Learning together: Sharing emergent and unconventional approaches to community-university collaboration

Learning together: Sharing emergent and unconventional approaches to community-university collaboration

On October 29th, CESI hosted an event showcasing innovative and unconventional approaches to community engagement. Through this event, attendees began to learn more about the multiple ways that people in various roles and locations pursue community-university collaborations. Presenters and participants explored how radical, emergent, and unconventional work can generate significant impact.

The day featured panels, presentations, workshops, and roundtable discussions covering a range of topics, including:

  • The impacts of community-university partnerships on Black students’ perceptions of history and identity
  • The power of story and its potential to create change
  • Using community perspectives to inform the planning and evaluation of community engaged learning initiatives
  • Successes and challenges of cross-sector, community-focused collaboration
  • Community experiences and insights from long-term partnerships
  • Justice-oriented approaches to community engagement
  • Using space as a basis for engagement
  • Non-academic modes of community-university collaboration
  • Generating and evaluating impact through institutional structures
  • Collecting and communicating the evidence of impact
  • Sharing resources and knowledge in community-university partnerships

Several questions were posed to the presenters, such as:

  • How do you collaborate to address community interests and create mutual benefits?
  • How do you work together to achieve positive social change?
  • How do you overcome challenges and barriers?
  • How do you and your collaborators work together creatively?
  • How do you generate and measure impact?

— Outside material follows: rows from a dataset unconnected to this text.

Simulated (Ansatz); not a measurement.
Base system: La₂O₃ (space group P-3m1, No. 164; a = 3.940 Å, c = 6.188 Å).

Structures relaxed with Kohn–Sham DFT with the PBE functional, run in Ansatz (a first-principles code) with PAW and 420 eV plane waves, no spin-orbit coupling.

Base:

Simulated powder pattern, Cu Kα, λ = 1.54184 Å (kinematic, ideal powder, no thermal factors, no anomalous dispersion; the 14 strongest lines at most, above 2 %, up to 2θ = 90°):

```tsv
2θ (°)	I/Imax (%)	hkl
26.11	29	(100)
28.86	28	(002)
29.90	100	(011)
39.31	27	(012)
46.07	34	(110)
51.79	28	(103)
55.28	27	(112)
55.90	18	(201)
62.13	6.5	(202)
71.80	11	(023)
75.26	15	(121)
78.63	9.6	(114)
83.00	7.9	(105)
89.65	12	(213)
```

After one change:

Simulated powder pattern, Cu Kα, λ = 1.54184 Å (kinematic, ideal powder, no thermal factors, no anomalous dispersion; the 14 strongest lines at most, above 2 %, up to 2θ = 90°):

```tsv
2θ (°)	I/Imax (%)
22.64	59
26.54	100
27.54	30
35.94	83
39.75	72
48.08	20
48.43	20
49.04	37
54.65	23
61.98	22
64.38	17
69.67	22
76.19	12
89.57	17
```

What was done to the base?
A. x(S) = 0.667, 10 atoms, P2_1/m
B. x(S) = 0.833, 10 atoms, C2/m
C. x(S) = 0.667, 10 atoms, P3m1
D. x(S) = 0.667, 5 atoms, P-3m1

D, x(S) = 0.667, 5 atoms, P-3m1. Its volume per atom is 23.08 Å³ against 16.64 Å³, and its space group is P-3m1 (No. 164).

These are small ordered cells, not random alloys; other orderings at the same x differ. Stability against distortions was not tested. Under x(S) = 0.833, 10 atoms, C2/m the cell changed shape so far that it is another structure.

Continuing to Learn Together:

In the post-event evaluation survey, many respondents appreciated the thoughtful organization and planning of presenters. Many felt that the event did a good job of showcasing the changing faces of leadership in community-engaged scholarship but that the event could've benefitted from fewer presenters and more engagement. 

Most respondents made new connections and felt their networks expanded, and around 75% felt that their experience will have an impact on how they approach their future work. Moving forward, several folks would appreciate tangible takeaways that they could apply in practice.